Miss Heather’s Apartment Share Inferno
Filed under: 11206, 11222, Crazy People, East Williamsburg, East Williamsburg Brooklyn, Greenpoint, Greenpoint Brooklyn, Greenpoint Magic, Greenwich Village, Williamsburg, Williamsburg Brooklyn
New York Shitty is a metropolis of pissers and moaners. Crappy jobs/job interviews, crappy dates, crappy landlords: someone has written a lengthy (and usually pithy) missive (or two) about them all. Yet no one has written about a subject that encapsulates all the previous and more: apartment shares and the people who offer them. Until today.
I care not for landlords, first dates or job interviews— but at least I know what all the previous involve: me getting fucked. Be it metaphorically, physically or both. The same cannot be said about apartment share interviews, as I learned several years ago.

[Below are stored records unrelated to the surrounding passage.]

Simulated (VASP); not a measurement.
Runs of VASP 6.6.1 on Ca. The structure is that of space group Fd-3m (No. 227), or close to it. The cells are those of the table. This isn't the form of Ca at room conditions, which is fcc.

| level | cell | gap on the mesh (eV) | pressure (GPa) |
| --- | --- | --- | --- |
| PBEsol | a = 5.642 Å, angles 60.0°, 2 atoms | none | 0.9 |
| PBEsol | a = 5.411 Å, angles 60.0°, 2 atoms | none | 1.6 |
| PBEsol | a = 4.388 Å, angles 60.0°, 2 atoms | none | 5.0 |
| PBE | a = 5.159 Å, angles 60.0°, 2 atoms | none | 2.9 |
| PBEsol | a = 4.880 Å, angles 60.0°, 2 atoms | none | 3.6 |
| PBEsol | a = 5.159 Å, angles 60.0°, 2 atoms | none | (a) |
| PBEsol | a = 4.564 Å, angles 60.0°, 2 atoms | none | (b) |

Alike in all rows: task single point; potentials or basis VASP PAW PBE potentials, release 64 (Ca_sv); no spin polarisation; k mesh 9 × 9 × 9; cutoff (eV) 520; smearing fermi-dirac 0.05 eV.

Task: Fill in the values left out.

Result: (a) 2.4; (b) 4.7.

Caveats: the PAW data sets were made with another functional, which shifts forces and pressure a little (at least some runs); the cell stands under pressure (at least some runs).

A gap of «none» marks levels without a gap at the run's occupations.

The purpose of this post is to showcase the three worst (and/or weirdest) apartment share interviews I have ever had. I have even taken the liberty of creating a handy checklist to track the depths of depravity I endured. Nothing says “you’ve arrived” (in HELL) like PowerPoint, after all.
CASE STUDY #1: THE DUNGEON
Vital Statistics
Location: Meserole Street and Graham Avenue
Rent: $450 a month
The Catch: It’s a SRO
Truth be told, I was not very jazzed about the location of this share. Sure, it is a beautiful building, but I am a Greenpoint gal through and through. However, when one is dirt-ass broke, she cannot afford to be choosy, so I checked it out.
When I arrived at the front door I was greeted by a young woman. I think she was from Belgium, though it was hard to tell. She was a very pleasant and elegantly dressed lady— which made up for the decidedly NON-elegant setting.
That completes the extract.